A common attack on a web application is trying to retrieve common files, such as .gitignore or README.md, using a tool such as dirbuster. The success of this approach depends a great deal on the quality of the word list. In this post we will try to compile our own word list from public data.

Retrieving common files

Web applications often have a webroot, that is exposed on the web server in a way that any file in the webroot can be retrieved over HTTP. This often exposes files that shouldn’t be public, especially if the project root is used as the webroot.

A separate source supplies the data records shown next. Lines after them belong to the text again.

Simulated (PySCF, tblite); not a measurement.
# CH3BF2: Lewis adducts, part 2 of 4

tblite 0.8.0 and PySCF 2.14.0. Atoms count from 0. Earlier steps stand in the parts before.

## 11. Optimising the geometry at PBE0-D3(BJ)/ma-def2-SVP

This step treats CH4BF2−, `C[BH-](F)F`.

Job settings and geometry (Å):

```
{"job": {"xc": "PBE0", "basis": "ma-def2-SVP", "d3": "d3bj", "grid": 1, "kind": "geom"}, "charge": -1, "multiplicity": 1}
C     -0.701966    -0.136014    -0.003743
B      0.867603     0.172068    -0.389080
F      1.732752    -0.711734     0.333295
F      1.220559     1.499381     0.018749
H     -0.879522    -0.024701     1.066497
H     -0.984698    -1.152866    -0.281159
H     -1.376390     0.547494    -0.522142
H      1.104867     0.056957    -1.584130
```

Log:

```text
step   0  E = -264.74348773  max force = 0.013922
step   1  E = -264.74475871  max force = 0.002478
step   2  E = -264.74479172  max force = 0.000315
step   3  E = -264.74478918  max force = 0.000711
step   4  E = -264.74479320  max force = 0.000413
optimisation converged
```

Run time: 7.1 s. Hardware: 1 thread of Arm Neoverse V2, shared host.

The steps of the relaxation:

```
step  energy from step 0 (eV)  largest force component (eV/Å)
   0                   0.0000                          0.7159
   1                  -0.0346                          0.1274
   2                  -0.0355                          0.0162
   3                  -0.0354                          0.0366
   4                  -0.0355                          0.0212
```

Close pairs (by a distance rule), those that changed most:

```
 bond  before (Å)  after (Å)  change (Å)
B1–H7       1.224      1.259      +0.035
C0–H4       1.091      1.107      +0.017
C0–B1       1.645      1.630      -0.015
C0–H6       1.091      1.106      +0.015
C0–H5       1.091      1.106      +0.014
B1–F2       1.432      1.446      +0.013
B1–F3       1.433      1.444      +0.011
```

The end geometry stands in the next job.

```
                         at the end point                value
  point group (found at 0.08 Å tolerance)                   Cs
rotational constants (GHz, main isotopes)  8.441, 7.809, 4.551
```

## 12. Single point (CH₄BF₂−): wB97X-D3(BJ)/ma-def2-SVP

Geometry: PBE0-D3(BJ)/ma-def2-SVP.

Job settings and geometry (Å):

This makes for an easy attack in which we try to retrieve all files in a certain list from a web server. Although this can be done with any web client, there are tools that specialize in finding public files given a word list. For example, dirb and dirsearch.

However, this success of this attack depends greatly on the quality of the word list. If a filename is not in the word list, it won’t be found. How can we improve our word list?

Common filenames in the webroot

We want to find filenames that are commonly used in the webroot of a project. We’ll use Google BigQuery to query GitHub repositories to find these filenames.

We’ll perform a query to find webroot directories in projects, and subsequently query the most common filenames in these directories.

First, find directory names for the webroot. This would typically be www or public or something like that. How can we recognize these? By the files they contain. If a directory contains favicon.ico or index.html or robots.txt, it is pretty likely to be a webroot. Especially for robots.txt, because that only works if it is served on the root of the server. We’ll query paths ending on robots.txt, and then use a regular expression to retrieve the directory name.

SELECT
  directory,
  COUNT(*) AS count
FROM (
  SELECT
    REGEXP_EXTRACT(files.path, r"([^/]*)/[^/]*$") AS directory,
    files.path
  FROM
    `bigquery-public-data.github_repos.sample_files` AS files
  WHERE
    path LIKE '%/robots.txt')
GROUP BY
  directory
ORDER BY
  count DESC
LIMIT
  10

This gives the following list, which seems to match our expectations:

  1. public
  2. web
  3. static
  4. app
  5. assets
  6. templates
  7. docs
  8. dist
  9. www
  10. src

Next, we’ll query common file names in these directories:

SELECT
  filename,
  COUNT(*) AS count
FROM (
  SELECT
    REGEXP_EXTRACT(files.path, r"/([^/]*)$") AS filename
  FROM
    `bigquery-public-data.github_repos.sample_files` AS files
  WHERE
    REGEXP_CONTAINS(files.path, r"/(public|web|static|app|assets|templates|docs|dist|www|src)/[^/]*$"))
GROUP BY
  filename
ORDER BY
  count DESC
LIMIT
  1000;

And this gives our list of files, starting with index.html.

Joining in the query

We did a poor man’s join in the previous example: we copy-pasted the output from one query into the other query. This results in some files that get included in the result while they shouldn’t be. For example, we found robots.txt often occurs in the directory named src. But then we queried the filenames for all src directories, not just the ones that contained robots.txt.

The solution to this is to query the full path of all directories containing robots.txt, and retrieving the filenames in those directories:

SELECT
  filename,
  COUNT(*) AS count
FROM (
  SELECT
    REGEXP_EXTRACT(files2.path, r"/([^/]*)$") AS filename
  FROM
    `bigquery-public-data.github_repos.sample_files` AS files1
  JOIN
    `bigquery-public-data.github_repos.sample_files` AS files2
  ON
    files1.repo_name = files2.repo_name
    AND files2.path LIKE CONCAT(REGEXP_EXTRACT(files1.path, r"^(.*)/[^/]*$"), '%')
  WHERE
    files1.path LIKE '%/robots.txt' )
GROUP BY
  filename
ORDER BY
  count DESC
LIMIT
  1000;

In this query we extract directories that contain robots.txt in table files1, and then select files that are contained in these directories using files2.

Paradoxically, this doesn’t give better results for our purposes. This query returns filenames in webroots, but the earlier set of queries may give better results for filenames that aren’t supposed to be in the webroot.

Conclusion

View or download the word list.

Using public GitHub data we compiled a list of common filenames in web directories, which can be used in combination with dirsearch to find files that shouldn’t be in the webroot.